How to Assault The Man in the High Castle

Friday , 19, June 2015 3 Comments

America, 1962 The Man in the High Castle Version (at the height of the popular appeal of the blockbuster novel, The Grasshopper Lies Heavy.)

I consulted the I Ching before writing this starter’s guide to The Man in the High Castle. It presented me with Hexagram 14.

All things come to the man…in a high position. – From Hexagram 14, I Ching

Never let it be said that the ancients have no sense of humor.

Ever since I first encountered Philip K. Dick’s masterpiece of alternate history, I was confused by readers and fans who hoped for a sequel to “finish” it. It wasn’t until even later that I discovered that Dick himself intended to “complete” the novel with a sequel.

Of all the books I have ever read, none has less need for a sequel than The Man in the High Castle. It is a complete work – a complete universe (or multiverse, if you must). More important, it is a complete story. The climax – which, despite the violence and world-rending involved – is subtle and potentially confusing, and though the story will linger in your mind for some time, the resolution is as masterful as any of Dick’s more action-oriented short stories with a kicker.

So, although I may simply be too stupid to realize that The Man in the High Castle really does have loose ends, it may still be helpful to provide a few tools so that you can be as fully satisfied with the book — as a complete work — as dumb ol’ me:

The book appears to have a simple plot: it follows the day-to-day dreams and troubles of Americans (native or migrant) living in a nation divided by the two superpowers – Japan and Germany – who conquered the world in World War II, following the assasination of FDR. In fact, you can enjoy the novel at the level of What If…? adventure alone. The societies and the psychological effects resulting from this jarring divergence are profound and interesting.

However, if you stay at that level, you may be bored or confused by the parts of the plot that ruminate on the encounters with the I Ching, Christianity, or a variety of the books that factor heavily as characters within the novel. So, here are the keys to unlocking some of the deeper portions of the text.

Keep in mind that The Man in the High Castle is not in any way a postmodern book (except for the fact that is far too often mistaken for one) – in fact, it has far more in common with Cervantes’ sixteenth-century novel Don Quixote than it does with – for example – the “New Wave” of SF in the 1960s that was contemporary to PKD’s masterpiece. Thus, any symbolism in it is of the traditional “signifier” kind, as opposed to the post-modern “subjective” kind. In other words, the text in The Man in the High Castle won’t give you vague “clues” to its symbols that can mean anything you want. It will pretty much come out and tell you what those symbols mean. This makes the mystery of The Man in the High Castle more interesting: you know that the book has to resolve based on those symbols, and that its plot means something specific, not “whatever the reader wants it to mean.”

Two Characters

Although The Man in the High Castle is written in sweeping epic style, with some long (but plot-critical) meditations on the interior lives and decisions (or non-decisions) of many characters, there are two characters who are distinct from the rest: Mr. Tagomi and Julianna Fink. Of all the powerful movers and shakers, thinkers and moneymakers, these two characters are the only ones who:

  1. take the lives of others within the plot and
  2. achieve a solid vision of the Truth about the topsy-turvy modern world.
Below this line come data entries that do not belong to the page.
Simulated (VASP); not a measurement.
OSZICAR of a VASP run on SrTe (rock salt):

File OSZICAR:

Thus, when you are reading The Man in the High Castle, pay special attention to those two characters, particularly when they or others (or even the reader!) question their own sanity, or when they have a decision to make. That doesn’t mean that other characters are superfluous: quite the contrary. But if you can pay special attention to those two, you will have a much better understanding of all the other characters, as well as key plot clues about the problem of artificial histories.

Books Within Books

A second major key to The Man in the High Castle is to be able to place the significance of the books within it. The first “book” is the I Ching, a sort of divining guide to a person’s deep questions about how one should conduct his daily life. It is notable that the I Ching in The Man in the High Castle is not a fictionalized version, but an English translation of the original Chinese commentary. Its excerpts are from the real thing.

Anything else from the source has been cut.